SelfTTS: cross-speaker style transfer through explicit embedding disentanglement and self-refinement using self-augmentation
New model disentangles speaker identity from emotion, achieving superior naturalness scores without external encoders.
A research team led by Lucas H. Ueda has unveiled SelfTTS, a novel text-to-speech architecture designed to transfer emotional speaking styles between different voices. The core innovation is its ability to perform this 'cross-speaker style transfer' without relying on any external, pre-trained models for speaker or emotion recognition. Instead, SelfTTS internally disentangles the two components—who is speaking and how they are speaking—using a combination of Gradient Reversal Layers (GRL) and a cosine similarity loss function. This forces the model to learn separate, clean representations for speaker identity and emotional content directly from the data.

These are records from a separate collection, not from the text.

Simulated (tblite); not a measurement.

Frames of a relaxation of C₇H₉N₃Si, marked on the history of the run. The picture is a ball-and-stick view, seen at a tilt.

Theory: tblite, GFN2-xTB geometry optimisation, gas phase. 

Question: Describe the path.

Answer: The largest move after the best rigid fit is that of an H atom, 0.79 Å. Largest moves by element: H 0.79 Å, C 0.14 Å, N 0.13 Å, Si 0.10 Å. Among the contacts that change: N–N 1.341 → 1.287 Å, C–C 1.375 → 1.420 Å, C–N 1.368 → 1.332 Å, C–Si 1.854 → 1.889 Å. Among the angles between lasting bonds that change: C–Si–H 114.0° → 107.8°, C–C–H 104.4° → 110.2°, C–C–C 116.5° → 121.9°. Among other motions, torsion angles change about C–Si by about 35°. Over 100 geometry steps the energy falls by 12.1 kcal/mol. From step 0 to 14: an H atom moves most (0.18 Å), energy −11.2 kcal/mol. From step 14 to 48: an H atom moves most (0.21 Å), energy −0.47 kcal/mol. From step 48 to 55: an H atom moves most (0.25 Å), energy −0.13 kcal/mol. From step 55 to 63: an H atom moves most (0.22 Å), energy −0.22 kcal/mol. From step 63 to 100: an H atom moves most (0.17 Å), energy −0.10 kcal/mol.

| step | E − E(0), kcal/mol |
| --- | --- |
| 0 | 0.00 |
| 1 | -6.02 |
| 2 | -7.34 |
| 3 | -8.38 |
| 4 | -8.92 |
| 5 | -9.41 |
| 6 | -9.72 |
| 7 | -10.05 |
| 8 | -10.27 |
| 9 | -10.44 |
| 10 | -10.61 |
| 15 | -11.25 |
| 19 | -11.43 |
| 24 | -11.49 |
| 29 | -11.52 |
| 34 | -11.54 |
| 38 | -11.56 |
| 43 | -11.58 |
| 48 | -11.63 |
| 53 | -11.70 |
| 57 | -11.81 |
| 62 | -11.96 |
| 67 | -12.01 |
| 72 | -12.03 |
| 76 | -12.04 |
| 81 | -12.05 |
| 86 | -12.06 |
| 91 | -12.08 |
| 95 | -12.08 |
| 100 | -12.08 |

To further refine these representations, the team introduced Multi Positive Contrastive Learning (MPCL), which clusters embeddings based on their speaker and emotion labels, enhancing the model's discrimination power. Perhaps the most clever aspect is the self-refinement stage, where the model uses its own voice conversion capabilities to generate augmented training data, effectively teaching itself to produce more natural-sounding speech. Submitted to Interspeech 2026, the paper reports that SelfTTS achieves superior scores in emotional naturalness (eMOS) and demonstrates more robust stability in preserving both the target speaker's timbre and the intended emotion compared to existing state-of-the-art methods.
- Eliminates dependency on external pre-trained speaker or emotion encoders, creating a more self-contained system.
- Uses Gradient Reversal Layers and Multi Positive Contrastive Learning for explicit disentanglement of speaker and style embeddings.
- Employs a self-augmentation refinement strategy, leveraging its own voice conversion to improve synthesized speech naturalness.
Why It Matters
Simplifies and improves emotional voice cloning for content creation, accessibility tools, and interactive media without complex model pipelines.